Things to Consider When You’re Named as Successor Trustee

NOVEMBER 2, 2015 VOLUME 22 NUMBER 40

When a family member dies, you will need to address a number of items. One that might come up: handling the revocable living trust they created.

If you are named as successor trustee you will have a number of obligations you need to discharge. You might need help from a lawyer and/or an accountant; you should not hesitate to consult one or both to figure out how much help you do need. Many of the successor trustees who consult us can do just fine without continuing legal help, but the process is not always easy or obvious.

We can provide you with an introduction to the considerations involved in handling a trust after the death of the trust’s settlor. Before we start, though, these caveats/warnings are appropriate: we’re only writing about Arizona law, and your situation might be very different than the other facts we assume here. Any questions in your mind about what needs to be done? Ask a lawyer.

With that in mind, here are some of the issues to consider shortly after the death of someone who named you as successor trustee:

What law applies? It’s not always obvious. If your mother signed her trust in Arizona and lived and died in Arizona, and you live in Arizona as well, her trust will almost certainly be governed by Arizona law. But what if she lived in another state and you live in Arizona? Or if the reverse is true? Or the trust says that another state’s law will apply?

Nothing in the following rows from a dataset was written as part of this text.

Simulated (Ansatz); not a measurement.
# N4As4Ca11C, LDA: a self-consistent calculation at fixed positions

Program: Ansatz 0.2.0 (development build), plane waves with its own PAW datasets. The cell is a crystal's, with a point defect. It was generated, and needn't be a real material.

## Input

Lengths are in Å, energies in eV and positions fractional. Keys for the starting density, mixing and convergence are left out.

The general rule: the law of the state where the trustee lives usually applies. That’s you, not your now-deceased mother. If you are the trustee, start by talking with a lawyer in your own community, and ask her whether she is the right person to advise you (of, if not, if she can refer you to someone in the right state).

Notice to beneficiaries. The law of many states — including Arizona — requires specific written notice to the beneficiaries of a trust after you take over as trustee of an irrevocable trust. Did you manage the trust for a time before your father’s death? Ask your lawyer about the applicable state law. This is an area where state laws differ.

Arizona says that notice is due within sixty days of a trust becoming irrevocable (as, for instance, upon the death of the settlor):

Within sixty days after the date the trustee acquires knowledge of the creation of an irrevocable trust or the date the trustee acquires knowledge that a formerly revocable trust has become irrevocable, whether by the death of the settlor or otherwise, shall notify the qualified beneficiaries of the trust’s existence, of the identity of the settlor or settlors, of the trustee’s name, address and telephone number, of the right to request a copy of the relevant portions of the trust instrument and of the right to a trustee’s report as provided in subsection C.

That’s Arizona Revised Statutes section 14-10813(B)(3). Note that it refers to a list of items the notice must include. You can read that description at the same link, but it basically requires information about the settlor, the trustee, the trust and its assets.

Identifying the beneficiaries. Who is a “beneficiary.” Suppose your father’s trust says that if you, all your children, and all your cousins die in a common accident, everything goes to a charitable organization. Does that mean that all notices have to be sent to that charity, too? Not necessarily.

Arizona defines people and organizations who need notice (they are called “qualified beneficiaries”) to include everyone who is entitled to (or even can receive) income or principal right now, plus anyone who could receive trust money if one thing happened (like the death of a beneficiary). That’s a bit of a simplification, but it should help figure out who is entitled to notice. The details are in Arizona Revised Statutes section 14-10103(14). It’s a little hard to read and interpret — talk to your lawyer about it if you have any difficulty figuring out who is a “qualified beneficiary.”

Review the trust. Not just the parts identifying the beneficiaries, or the list of successor trustees. Read the entire trust. It might tell you to do more than the law requires. In some cases, it might tell you that you can do less than the minimum spelled out in the law — though sometimes those provisions are ineffective. Talk to your lawyer if you have any questions about minimum or maximum requirements.

Certificate of trust. When your mother signed her trust, she probably created a short (two- or three-page) document that listed the trust’s name, her status as trustee and the name of her successor trustee (among other things). You will probably want to prepare a similar document as successor trustee, and it might need to be filed with the County Recorder’s office in any county where the trust owns real estate. Arizona Revised Statutes section 14-11013 tells you what you might include in that certification, but it doesn’t provide a form. Having a hard time finding a good form? That’s because every case is so different — depending on how many and who the beneficiaries are, what kinds of assets the trust holds, the relationship of the successor trustee, and other things. Ask your lawyer for help.

Taxes. You knew that taxes would be an issue, right? Someone (and it’s probably you) will need to sign and file a final federal income tax return for the part-year they lived. The trust will be a separate taxpaying entity, and will need to secure a taxpayer ID number (an EIN) and file at least one federal income tax return. There will need to be state income tax returns for the state where your family member lived, and for the trust in one or more states. This is a good item to discuss with your accountant.

There’s more. This list is far from complete. It’s an attempt to give you some idea of what you’re facing, and to help you figure out whether you need to consult a lawyer. Not sure? That’s the best evidence that you need to get good legal counsel.